This definition is rather strict indeed, more than I thought.
So note that, by definition, it will never ever be mainstream for in-store purchases. Because, by fiat decree, every business has to accept local fiat money, so there is no chance for bitcoin to be accepted by more place than every business (that is, until state/fiat money fails).
Re: Bitcoin mining made easy
Posted: 12 Jan 2014, 12:19
by varikonniemi
smoth wrote:Why or never? Who says it won't slowly gain footing via the internet shops?
The exponential adoption rates of technologies. The adoption of Bitcoin has displayed the most steep S curve of any technology, ever.

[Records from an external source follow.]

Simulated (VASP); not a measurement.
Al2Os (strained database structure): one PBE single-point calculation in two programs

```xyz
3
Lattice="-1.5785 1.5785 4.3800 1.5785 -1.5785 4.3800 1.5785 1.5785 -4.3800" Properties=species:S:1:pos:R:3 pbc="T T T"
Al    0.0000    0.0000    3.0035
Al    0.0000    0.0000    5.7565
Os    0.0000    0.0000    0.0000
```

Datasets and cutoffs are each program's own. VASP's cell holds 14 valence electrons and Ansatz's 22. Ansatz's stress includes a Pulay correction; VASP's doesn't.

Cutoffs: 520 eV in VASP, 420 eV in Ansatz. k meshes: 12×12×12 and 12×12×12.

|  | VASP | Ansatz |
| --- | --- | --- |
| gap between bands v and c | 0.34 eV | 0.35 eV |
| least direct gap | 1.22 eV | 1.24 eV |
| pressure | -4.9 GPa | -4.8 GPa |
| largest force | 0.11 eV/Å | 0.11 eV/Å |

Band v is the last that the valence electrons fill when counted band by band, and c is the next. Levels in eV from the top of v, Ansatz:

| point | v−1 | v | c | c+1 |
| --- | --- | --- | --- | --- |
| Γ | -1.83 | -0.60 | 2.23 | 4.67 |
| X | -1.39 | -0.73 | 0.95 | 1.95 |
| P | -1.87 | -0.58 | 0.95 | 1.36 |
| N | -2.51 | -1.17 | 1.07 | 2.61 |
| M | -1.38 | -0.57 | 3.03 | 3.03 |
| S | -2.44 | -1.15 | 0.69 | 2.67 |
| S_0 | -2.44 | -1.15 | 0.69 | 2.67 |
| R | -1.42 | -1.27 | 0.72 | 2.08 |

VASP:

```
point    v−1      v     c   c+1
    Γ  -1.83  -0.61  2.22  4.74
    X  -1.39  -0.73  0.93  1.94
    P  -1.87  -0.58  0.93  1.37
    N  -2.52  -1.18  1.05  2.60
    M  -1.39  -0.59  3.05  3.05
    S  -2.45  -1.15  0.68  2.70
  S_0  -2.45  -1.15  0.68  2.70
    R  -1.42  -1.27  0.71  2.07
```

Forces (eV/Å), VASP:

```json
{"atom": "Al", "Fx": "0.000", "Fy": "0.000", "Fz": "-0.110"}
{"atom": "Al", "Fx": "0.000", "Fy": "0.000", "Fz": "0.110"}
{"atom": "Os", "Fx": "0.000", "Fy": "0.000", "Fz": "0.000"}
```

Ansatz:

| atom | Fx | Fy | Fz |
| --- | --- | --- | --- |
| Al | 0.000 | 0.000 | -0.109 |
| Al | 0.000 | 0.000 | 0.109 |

cheapsheep wrote:That's a bit too much... also, for a business time=money and it takes time to understand bitcoin. Sure, the payment processor currently used by a business may add bitcoin support and this would result in zero cost to business, but I think it will not be the majority.
This technology has no friction. Therefore only knowledge and a decision is required. A year is plenty for the knowledge to reach "mainstream".
And on his CNN appearance (
http://bit.ly/19l0kkO ) he specifically called out Amazon and said the major retailers will have to accept Bitcoin because otherwise they will be giving up this market segment without a fight and he doubts they will do that. Considering Bitcoin's first 24 hours of sales at Overstock accounting for about 4.5% of annualized revenue, far greater than the 2.7% based on Reddit's numbers, I think any retail CEO worth his salary has to be seriously considering Bitcoin now.
Re: Bitcoin mining made easy
Posted: 12 Jan 2014, 13:38
by knorke
Money does a circular flow, simplified version:
People buy prodcuts from companies. (money goes from people to company)
Companies pay people their wages. (money goes from company to people)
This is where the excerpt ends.